Notes by web site editor: This article was also reprinted in the pamphlet, Daniel De Leon, _Father Gassoniana_, 1912, pamphlet retitled _Abolition of Poverty_ with the reprint of 1935. The article was also included as an appendix to the SLP pamphlet, Arnold Petersen, _Daniel De Leon: Social Scientist_, 1945, page 65, with the first paragraph deleted, and a new title 'Materialist Conception of History'. -- M.L.

In a way, it should seem superfluous to take up here the defense of Materialism, one of the features of Socialism that the Jesuit Father Thomas I. Gasson rebuked in his Boston, February 6, address. The exposure made of the opposite theory in the twelfth article of this series might be deemed a sufficient demonstration of the correctness of the materialist philosophy. Nevertheless the demonstration having been negative, having consisted only in exposing the untenableness of the opposite philosophy, a positive, direct demonstration is demanded by the weightiness of the subject. If one of two disputants maintains that 2+2=16, it does not follow that the demonstration of 2+2 not making 16, is equivalent to the demonstration of the proposition that 2+2 make 36, that may be advanced by the other disputant.

The materialist conception of history is not a deduction from assumed premises. It is the induction from facts carefully ascertained and construed together. These facts history furnishes in abundance. They leave room for no alternative other than either reject the facts as false, an impossible thing, or, accept the materialist conclusion to which these facts point. From the inexhaustible quarry of historic facts a few leading ones will suffice.
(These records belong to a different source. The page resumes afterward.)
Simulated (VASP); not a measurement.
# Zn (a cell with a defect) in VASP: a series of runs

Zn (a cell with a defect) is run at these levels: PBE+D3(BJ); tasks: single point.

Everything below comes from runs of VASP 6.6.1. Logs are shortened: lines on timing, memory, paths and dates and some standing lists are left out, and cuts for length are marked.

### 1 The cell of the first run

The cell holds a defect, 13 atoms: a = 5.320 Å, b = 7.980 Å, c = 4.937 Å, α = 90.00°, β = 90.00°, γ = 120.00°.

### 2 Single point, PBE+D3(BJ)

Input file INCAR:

The sense that involuntary poverty is an evil to him who is afflicted therewith is found in all literature, and in all ages. The sense of the evil has affected people in two ways. What those ways were is typified by the best types of the people differently affected. Isaiah and Plato may be taken as the oldest types on one set; Aristotle and Xenophon as the oldest types of the other set.

The set typified by Isaiah and Plato undertook to remove the affliction of involuntary poverty, then and there. There reasoning was that, involuntary poverty being an evil, the moral sense must revolt against it; and, seeing that morality could not bide by the sufferings of mankind, all that was needed was to render man moral. A quickened morality was to establish paradise on earth -- Isaiah's "Kingdom of the Lord of Hosts", Plato's "Republic".

The set typified by Aristotle and Xenophon looked upon involuntary poverty as an evil, but a necessity, an unavoidable evil. The Aristotelian passage, cited by Marx, -- "If every tool, when summoned, or even of its accord, could do the work that befits it, just as the creations of Daedalus moved of themselves, or the tripods of Hephaestus went of their own accord to their sacred work, if the weaver's shuttles were to weave of themselves, then there would be no need either of apprentices for the master workers, or of slaves for the lords." -- this passage strikes the key-note of the reasoning of this set.

There is not on record, in the history of intellectual development, another instance of an error of judgment embodying a truth of such colossal proportions as the error which the Aristotle-Xenophonian school uttered in the passage cited above. There is no other instance of error big with such constructive powers.

The Aristotle-Xenophonian school looked upon involuntary poverty as unavoidable because the tool did not move of itself. Under such mechanical conditions, the alternative was -- either economic dependence, that is, involuntary poverty, for all, with leisure, hence, the opportunity for intellectual expansion for none; or, economic dependence, hence, involuntary poverty with its train of suffering for the masses, and the consequent economic independence for some.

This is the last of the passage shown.